Does the World Evolve or Elove?

By Mitchell Jay Rabin
Host of A Better World
Mondays and Wednesdays at 6 pm
It is awfully striking that what our highest aspiration is, to consciously evolve as a species into the fullest expression of our human nature, involves a word so intricately intermixed with it: to Evolve and to Love...but a couple of letters off from each other. Is there a significance? Can we infer one, impute one? Can we simply gently forge a relationship between loving and evolving in our brains, through the dendritic relations, re-shaping our neuro-circuitry along lines most desirable? Can you imagine if our evolution was really predicated on our ability to love, love well, deeply, fully, always and everywhere, with everyone and all sentient living things?! Would that not just be one of the most fun ways to grow into our human fullness which we could then describe as nothing short of Divine?
What if we just made a whole host of different assumptions about life, that it's not "hard, difficult, dangerous, risky, cliff-hanging", but rather, "smooth, easy, flowing, light, full of joy, love, compassion and pleasure?" What kind of world would we have?
Knowing what we know about energy, morphogenetic fields, quantum reality and critical mass/tipping points, what if we were to 'tip' in another direction through massive acts of love, like the sun sending beams warming up the planet? What if we were to at least temporarily to let go of our personal darker, shadowy attachments, anger, shame, guilt, embarassment, negative belief systems about the nature of 'reality'? Whoa, a breath of fresh air!

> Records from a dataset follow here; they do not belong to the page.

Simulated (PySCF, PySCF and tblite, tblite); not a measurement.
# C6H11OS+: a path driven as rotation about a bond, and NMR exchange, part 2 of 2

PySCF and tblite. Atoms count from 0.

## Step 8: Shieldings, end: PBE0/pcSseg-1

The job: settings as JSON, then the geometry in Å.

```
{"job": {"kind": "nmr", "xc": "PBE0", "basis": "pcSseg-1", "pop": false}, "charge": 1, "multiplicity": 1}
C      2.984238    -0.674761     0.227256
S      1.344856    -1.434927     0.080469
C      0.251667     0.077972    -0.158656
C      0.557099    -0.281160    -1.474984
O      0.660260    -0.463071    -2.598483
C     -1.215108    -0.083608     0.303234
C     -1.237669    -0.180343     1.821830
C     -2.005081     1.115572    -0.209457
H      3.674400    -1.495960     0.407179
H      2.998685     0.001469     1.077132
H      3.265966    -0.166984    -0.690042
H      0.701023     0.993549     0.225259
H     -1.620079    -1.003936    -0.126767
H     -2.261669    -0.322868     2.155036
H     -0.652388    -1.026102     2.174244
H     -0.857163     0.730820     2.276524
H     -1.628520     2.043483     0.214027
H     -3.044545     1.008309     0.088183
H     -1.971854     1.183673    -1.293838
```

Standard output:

This Christmas was so beautiful. Honestly, I wasn't with my family of origin, love them as I do. I was with another family, a group of homeless people, so-called, at a local church, where another unsung hero, Dafne, of the Carribean restaurant at 14th and 2nd Ave., served a Jamaican-style Christmas dinner to nearly 75 folks who really needed some nourishment and a warm meal. A group of us were there to sing carols and to serve up a hot meal, forming a feeling of bond and family among people who, for whatever reason, or down on their luck, and need a helping, loving hand. When I'm not with my own direct family, I have been with these folks, and it's truly the most beautiful way to spend Christmas that I've yet discovered. It lets one know that there really is, down deep, one heart, and we're all a beat within it.